If you read our blog about acrylic vs. glass, you may also be interested in the difference between glass and crystal. What we refer to as crystal originally started as lead glass; where lead was introduced into the chemistry (as lead oxide, PbO) of glass making it shinier and easier to work with. True crystal is usually defined as having a minimum of 24% lead.
Lead was first added to glass on an industrial scale in the 1600's. It makes the glass denser and decreases the speed at which light travels through it. This causes refraction of the light. Lead Crystal has an index of refraction of n = 1.7, which means it reflects light greater than regular (soda-lime) glass and is therefore more brilliant. In addition the light is refracted into it's component wavelengths which is what causes rainbows.
An interesting note is that the term "crystal" actually refers to a particular property that pertains to solid matter when their atoms and sometimes molecules form an organized lattice structure in space. Ice for example is, at an atomic level, a crystal; when we look at it from an atomic level we see the atoms arranged in a structured pattern. Ironically glass does not have this crystalline property and therefore referring to crystal glassware as "crystal" is actually a misnomer.

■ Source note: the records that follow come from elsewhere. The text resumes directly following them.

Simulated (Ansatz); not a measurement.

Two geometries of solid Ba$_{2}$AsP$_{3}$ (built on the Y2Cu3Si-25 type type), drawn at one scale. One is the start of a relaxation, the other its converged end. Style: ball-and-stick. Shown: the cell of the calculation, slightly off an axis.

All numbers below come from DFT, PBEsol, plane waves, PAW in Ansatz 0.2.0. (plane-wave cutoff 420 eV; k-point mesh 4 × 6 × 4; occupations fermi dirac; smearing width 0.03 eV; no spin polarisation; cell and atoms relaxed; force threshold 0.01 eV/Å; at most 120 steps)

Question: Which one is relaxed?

Now a days true "Lead Glass" is rarely manufactured due to the health risks associated. Lead is extremely poisonous and hazardous; it can cause severe damage to various body organs and even death if exposed. The lead from lead glass containers contaminates stored liquids, therefore never ingest anything stored in lead glass! In place of lead barium oxide, zinc oxide or potassium oxide are used.
And so finally this brings us to the question I am sure you have all been asking yourselves: Why do crystal glasses sing, but soda-lime glasses do not?
The changes in properties of the glass when infused with lead are not only responsible for the physical differences between crystal and glass, but also the acoustic differences.